Monday, April 10, 2017

The Crime Numbers Report

Late on Friday, the German federal police released a report that concerned crime and statistics for 2016.  It's NOT the kind of report that the Bundestag or Chancellor Merkel would be happy about.

For all of last year, there were roughly 295,000 crimes reported to local, state and federal cops....which go to an immigrant or 'visitor' in Germany.  That's up from 205,000 in the year 2015.

Welt reported the bulk of this report.  It's the kind of thing that will draw public forums over the next month, as cops, journalists, and politicians try to get a handle over the problem.

Oddly, one of the chief areas reported, was counterfeiting.  When bogus bills were turned up or the cops were on some case....around 29-percent of the people arrested or detained....were immigrants or migrants.  What the cops didn't say was who exactly.  If you asked the federal cops....they might not have the database to divide these up.  For example...if the federal cops busted six Serbian gangs up in 2016, and hustled off two-hundred members of their gang for detention, they'd be listed not as an immigrant, but likely as a 'visitor'.

Twenty-six percent of all robberies and brake-in's?  Immigrant or visitor.  That's a quarter of these situations that they can directly tie a guy of one particular origin to the crime.

Violent assault?  Cops arrested or detained twenty-four percent, which were foreign or visitors.  Course, you could comment that when some fight broke out in such-and-such visitor center with 12 drunk Somali guys fighting amongst themselves.....all twelve counted as an arrest statistic.  I would take a humble guess that between local and state cops.....there's at least 1,500 individuals arrested in these immigration holding centers on assault or fighting charges for 2016.  In this case, they were fighting their own crew, their own people, and mostly out of frustration or drunken behavior.

The federal cops also reported in this statistics report.....that 450 individuals were held or arrested because they attempted to kill someone.  The someone is not defined in this report....it could be an associate at the refugee center, their wife, or the guy who insulted their wife at the center.  It could be someone on the street who just said the wrong thing and got the guy all hyped up.  Sixty-six of these individuals were noted as murder suspects.  I should note the word suspect because the cops were kinda clear that case hadn't gone to court as of yet.
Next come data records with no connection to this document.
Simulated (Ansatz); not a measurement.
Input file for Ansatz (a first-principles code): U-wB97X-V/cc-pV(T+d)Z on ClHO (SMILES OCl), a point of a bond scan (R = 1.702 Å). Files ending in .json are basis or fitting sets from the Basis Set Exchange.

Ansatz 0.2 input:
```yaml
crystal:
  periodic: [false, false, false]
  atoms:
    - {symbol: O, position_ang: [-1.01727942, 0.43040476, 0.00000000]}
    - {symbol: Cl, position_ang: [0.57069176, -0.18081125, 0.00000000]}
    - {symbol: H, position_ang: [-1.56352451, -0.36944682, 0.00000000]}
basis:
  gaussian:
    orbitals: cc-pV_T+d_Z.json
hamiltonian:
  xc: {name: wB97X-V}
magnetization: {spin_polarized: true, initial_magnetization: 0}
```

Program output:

The landscape for crime in Germany is vast.

You have various criminal gangs which are active in various areas now.  You have Lebanese, Serbian, Russian, Romanian, Bulgarian, Albanian, Italian, and Tunisian groups which have formed into gangs and get involved in different crime ventures.  Some have visas.....some simply use the visitor status....and some just laugh at the rules.

To suggest that the Syrians or Iraqis who sought Germany as a safe-place because of ISIS are part of the big numbers game of crime.....probably won't work.  You just don't see enough evidence of that.

Will someone try to force the cops to further identify the sub-divisions of the immigrants or visitors involved in these crimes?  Maybe.  But I suspect that the politicians would prefer less reporting and just avoid this topic entirely....just saying a criminal is a criminal rather than saying he might be a foreign criminal.  The public won't be happy about that, but that's typically the way to handle this.

A crisis stage?  No.  The federal cops aren't suggesting that.

I think the angle taken by the federal cop report is this....they want to put prosecutors and the BamF group (the immigration controlling agency) at the tip of the problem.  If they arrest a hundred immigrants on fairly serious crime (drug sales, assault, home theft, etc)....upon conviction, they want the folks removed from Germany.  This long drawn out delay period?  It's giving the guy an idea that he got away with his crime and that no one is serious about enforcing laws in Germany.  The cops have a point in this.

The other side of this problem is that a fair number of people in Germany aren't in the immigration or asylum group.  These are Romanians, Bulgarians, and Russians.  In this case, something of a more creative nature will have to be done.

In an election year, the statistics shown don't really help the top two political parties or Merkel.  It makes their political slant a bit more difficult.  Both the SPD and CDU parties will have to react, and talk about an issue which they aren't happy to discuss.  In the end.....there's likely to be more solutions put on the table to make voters happy.